Among the combined highlights:

Q: When did you first get the idea to write this book?

A: It’s strange to find somebody like me, from rural Illinois, near St. Louis, writing a book about Cleveland. I grew up as a Cardinals fan. But here’s how the germ happened: My grandfather on my dad’s side was hard of hearing, so he didn’t go to World War II. Instead he worked in an airplane factory in St. Louis. He would go to Sportsman’s Park, which at that time hosted two baseball teams: the Cardinals, who were always great, and the Browns, who were terrible. My grandfather was an unusual man, in that he was a big fan of the Browns.

The last owner of the Browns (before they became the Baltimore Orioles) was Bill Veeck, the iconoclastic showman. I wanted to pursue a longer project about him. While researching, I went back to his earlier years owning the Indians. Reading through the archives of The Sporting News at the New York Public Library, I kept seeing these four names coming up: Bill Veeck, Larry Doby, Satchel Paige and Bob Feller. You had these four men, two white and two Black, and they each seemed to represent different facets of the integration that was happening at the time. I thought, the larger story is to be told here, through these four individuals.

Q: How difficult was to assemble and craft the parts of these stories together?

A: The most unfortunate thing is the book takes place from 1946 to 1948. I started researching it in earnest three to four years ago so by the time I did that, so many principal characters in the book had passed away and limited the first-hand stories I could have gotten. I had to rely on archives. Luckily there has been a lot written. They wrote a lot about themselves and some did more than one autobiography. I figured the way I framed the story and wanted to make it as compelling and entertaining as possible. I think it’s an alternate story of integration than one we are normally told. And when people ask why isn’t this as well known? I think perhaps the narrative has been lost outside of Cleveland and I wanted to tell this in a way that would grab you and make it just as meaningful.

Q: In what way is the book you wrote different from the book you set out to write?

A: It was originally going to start when Doby entered the league with the Indians, on July 5, 1947. I was going to start the narrative right in the middle and do flashbacks as necessary. But as I was researching, I realized you really needed to get the wartime experiences — all of them had experiences then that shaped how they approached the postwar years. And I found these characters were crisscrossing with one another and even colliding before they’re together on the Indians. Feller and Paige first faced each other when Feller was 17. They played against each other dozens of times in barnstorming games that captured the nation’s attention. Feller had it in his mind all those years that he really wanted to join forces with Paige. So I needed to go a lot further back, which is why the book now starts in 1936, to show who these men were before and during the war.

Also of note:

== In 2015, Epplin, who is also a huge fan of Charles Schultz’s “Peanuts,” penned a piece for L.A. Review of Books about the demise of the newspaper cartoon section.

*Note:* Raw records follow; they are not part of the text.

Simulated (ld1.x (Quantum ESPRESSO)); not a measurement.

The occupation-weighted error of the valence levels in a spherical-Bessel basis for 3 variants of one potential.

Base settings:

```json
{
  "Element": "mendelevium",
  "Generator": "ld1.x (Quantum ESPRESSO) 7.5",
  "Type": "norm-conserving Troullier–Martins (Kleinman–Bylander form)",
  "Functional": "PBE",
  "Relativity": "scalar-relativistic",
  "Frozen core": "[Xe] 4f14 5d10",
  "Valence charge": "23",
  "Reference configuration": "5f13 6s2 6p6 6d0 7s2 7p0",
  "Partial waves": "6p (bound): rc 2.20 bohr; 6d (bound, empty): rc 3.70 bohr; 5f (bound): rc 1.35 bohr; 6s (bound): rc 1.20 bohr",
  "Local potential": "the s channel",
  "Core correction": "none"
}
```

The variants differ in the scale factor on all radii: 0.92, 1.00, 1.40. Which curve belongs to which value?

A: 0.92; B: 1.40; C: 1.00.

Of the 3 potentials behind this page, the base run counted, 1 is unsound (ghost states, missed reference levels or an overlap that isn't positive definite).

== One more thing to consider about the history of Cleveland baseball, less than 50 years before that ‘48 season:


More to read

* Rocco Constantino’s “Beyond Baseball’s Color Barrier: The Story of African Americans in Major League Baseball Past, Present and Future” (Rowman & Littlefield, $32, 232 pages, due for release May 12, 2021) may already look a bit outdated with a cover photo of Mookie Betts in a Boston Red Sox uniform. Yet inside, there’s mention of how the Dodgers’ Dave Roberts was the first considered to be African-American (he is also part Asian) to lead a National League team to a World Series title — with Betts leading the way.
Here, we go back to Black participation in baseball from the 1800s to the present, including its boom of the 1970s through the strike of ’94, when stars like Aaron, Mays and others gained a rightful spotlight and the torch was passed onto the likes of Barry Bonds, Frank Thomas, Kirby Puckett, Barry Larkin and Ken Griffey Jr.
“While the percentage of African American ballplayers may have steadily decreased in the past 20 years, the impact they have made on the game has not,” writes Constantino, a Santa Barbara resident. “But before all of that was possible, there was Will White, Moses Fleetwood Walker and the subsequent rift that divided baseball along the color line for more than 60 years.”
Erik Sherman, author of the latest “Two Sides of Glory: The 1986 Boston Red Sox,” offers this review for the work of Constantino: “Not since [Robert] Peterson’s ‘Only the Ball Was White’ (released in 1999) have I read a more complete, thought-provoking history of the Black experience as it pertains to both the Negro and Major Leagues. Even better, in ‘Beyond Baseball’s Color Line,’ Constantino takes a deeper dive, bringing us full circle from the pre-Jackie Robinson era to today when African American participation in the game is at a multi-decades low. Constantino brings to life the legends and voices of Black baseball—their struggles, their courage, and their oft-untold exploits. A must-read for anyone who wants a more thorough picture of our National Pastime—and our country’s complicated history. An appropriate story for our current, turbulent times.”